Hey, I am sorry that I was an ass to you for the past couple of days that I was with you. I am sorry and I hope that you will forgive me. I will write you and call you whenever I have time to enjoy talking with you, okay? I just want to explain exactly why I was acting so mad and pissy to you for the last couple of weeks, I know I probably shouldn't but I have to be true to you. I was just so cared and worried that you will not have the same love for me when I come home to you. I know that I shouldn't have acted like that and that is why I am truly and deeply sorry for making you hurt on both the inside and outside, but you must believe that my love for you will either stay the same or grow because without you I am lost.

I should have told you all of this before I left but I did not want to see you cry anymore or be hurt with me watching because I can't even stand to watch that. So for all the pain that I have caused you, I am sorry. Believe me, I do love you and I never meant to hurt your feelings.

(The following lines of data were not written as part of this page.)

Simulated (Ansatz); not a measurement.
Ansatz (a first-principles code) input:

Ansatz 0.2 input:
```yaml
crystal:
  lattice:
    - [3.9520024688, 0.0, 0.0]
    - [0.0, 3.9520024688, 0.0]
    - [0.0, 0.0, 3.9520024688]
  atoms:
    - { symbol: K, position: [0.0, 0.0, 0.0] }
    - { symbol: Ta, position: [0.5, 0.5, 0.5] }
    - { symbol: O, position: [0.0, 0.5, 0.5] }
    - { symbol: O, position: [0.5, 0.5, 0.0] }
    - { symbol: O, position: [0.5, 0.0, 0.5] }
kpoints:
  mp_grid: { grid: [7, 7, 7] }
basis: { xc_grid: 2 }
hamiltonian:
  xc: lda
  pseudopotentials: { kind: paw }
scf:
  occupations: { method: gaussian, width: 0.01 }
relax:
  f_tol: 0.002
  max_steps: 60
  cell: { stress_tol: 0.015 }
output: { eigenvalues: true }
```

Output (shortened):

I am very sorry for that but right now I can't stop thinking about how much I actually love you. I don't know if you have been thinking about it, my guess is that you probably have and you might have even cried. To tell you the truth, if I could cry about it I probably, would because I get watery eyes just thinking about how beautiful you are and how happy I am with you.

I love you with all my heart Tabitha. I love you so much. It hurts me to sit here thinking about you and knowing that I will not be able to see you for 14 months. Even after talking to you twice today I came back to my room, set out our picture, and I became emotional just looking at your picture and thinking about you.